Figure 4a is a top view of blade with a solar panel applied;

Figure 4b is a perspective view of a blade with a solar panel applied thereto;

Figure 5a is a top view of the rotor;

Figure 5b is a perspective view of the rotor

Figure 6a is a top view of the rotor spacer;

Figure 6b is a perspective view of the rotor spacer;

Figure 7a is a perspective view of the end cap of the blade from a first side;

Figure 7b is a perspective view of the end cap from a second side;

Figure 8 is an exploded top view of the dual mounting system;

Figure 9 is an exploded part perspective view of one end of a blade and the end cap;

Figure 10 is a part exploded perspective view of the other end of the blade and the hub; and

Figure 11 is a perspective view of the motor/brake unit.

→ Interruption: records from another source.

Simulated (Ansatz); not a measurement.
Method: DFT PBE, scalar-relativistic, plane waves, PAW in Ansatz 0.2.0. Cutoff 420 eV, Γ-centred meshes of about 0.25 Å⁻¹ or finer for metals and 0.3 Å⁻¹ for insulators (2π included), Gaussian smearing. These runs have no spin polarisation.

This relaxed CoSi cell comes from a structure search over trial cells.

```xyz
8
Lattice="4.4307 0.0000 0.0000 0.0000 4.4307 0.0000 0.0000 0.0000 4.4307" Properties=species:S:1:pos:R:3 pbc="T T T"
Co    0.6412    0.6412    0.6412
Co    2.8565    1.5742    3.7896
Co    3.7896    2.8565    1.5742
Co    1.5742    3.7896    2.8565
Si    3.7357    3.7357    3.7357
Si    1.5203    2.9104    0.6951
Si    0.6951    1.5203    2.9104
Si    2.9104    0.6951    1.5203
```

In Figures 1 to 3 there is shown the vertical axis wind turbine 1 having a support structure 2 rotatable about a turbine axis. At least one turbine blade 3 20 having a longitudinal axis is provided and configured in mechanical communication with the support structure 2 such that the blade 3 is pivotable about the turbine axis. The blade 3 extends radially from the turbine 1 such that the longitudinal axis of the blade 3 is substantially perpendicular to the vertical turbine axis. Solar panels are positioned on the top surface of the blades as shown, whereby the solar panel/blade arrangement is shown in Figures 4a and

4b.

The blade 3 is coupled to the support structure 2 for example a rotor 2a and in turn the rotor 2a is coupled to a central shaft 4 of a generator 5. The rotor is shown in Figures 5a and 5b. The generator is located at the top of a pole 6 and as such is spaced from the ground This means that the blade 3 is located at or proximal to the top of the central pole and is spaced sufficiently above the ground so as to allow the entire length of the blade 3 to receive the increased wind forces incident at such heights. This differs to standard vertical axis wind turbines where the blade in the position below the rotor experiences lower wind forces. Further, the blade 3 is shaped to permit the wind to continue along its path.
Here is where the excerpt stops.